Update Item Specifications

Item-Specifications.md

@@ -2,9 +2,9 @@ This page is devoted to concepts and designs for the structure of items in the T
 
 ## Map-like object indexed by identifier and types
 
-In this concept, we think of the TypeDispatcher object `math` simply as a big map indexed by a string identifier and a list of types, with a handful of special properties:
+In this concept, we think of the TypeDispatcher object `math` simply as a big map indexed by a string identifier and a list of types. Since those are complex non-string indices, which JavaScript doesn't really handle gracefully, we provide the basic indexing method `math.resolve('foo', [T1, T2, ..., Tn])`, with a handful of special properties:
 
-* The `math` object is set up so that you can write `math.foo(a, b, c)` to call `math['foo', [typeOf(a), typeOf(b), typeOf(c)]](a, b, c)`.
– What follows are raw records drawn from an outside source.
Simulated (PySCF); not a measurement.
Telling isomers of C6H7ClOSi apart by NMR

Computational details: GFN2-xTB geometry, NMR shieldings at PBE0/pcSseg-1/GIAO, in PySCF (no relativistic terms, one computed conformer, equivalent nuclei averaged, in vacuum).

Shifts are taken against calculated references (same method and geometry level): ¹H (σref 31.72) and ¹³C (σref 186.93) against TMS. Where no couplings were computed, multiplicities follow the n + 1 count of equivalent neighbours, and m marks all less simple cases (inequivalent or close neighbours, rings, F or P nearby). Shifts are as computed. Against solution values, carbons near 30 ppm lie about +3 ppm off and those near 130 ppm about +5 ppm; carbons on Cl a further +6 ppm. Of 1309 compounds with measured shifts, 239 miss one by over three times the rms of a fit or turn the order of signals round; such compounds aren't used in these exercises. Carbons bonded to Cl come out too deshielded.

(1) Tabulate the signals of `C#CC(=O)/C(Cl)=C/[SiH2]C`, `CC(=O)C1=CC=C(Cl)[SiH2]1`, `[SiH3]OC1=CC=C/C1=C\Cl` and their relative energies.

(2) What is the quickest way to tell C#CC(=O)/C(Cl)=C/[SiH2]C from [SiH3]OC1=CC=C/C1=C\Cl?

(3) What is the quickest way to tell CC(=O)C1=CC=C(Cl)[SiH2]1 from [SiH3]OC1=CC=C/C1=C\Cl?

+* The `math` object is set up so that you can write `math.foo(a, b, c)` rather than `math.resolve('foo', [math.typeOf(a), math.typeOf(b), math.typeOf(c)])(a, b, c)`. For values that are functions, we should also be able to write `math.foo.resolve(T1, T2, T3)`.
 * The stored entities are "dependent objects" -- they record at their creation time what other entries of the TypeDispatcher object they depend on, and if any of those change, they are regenerated as needed.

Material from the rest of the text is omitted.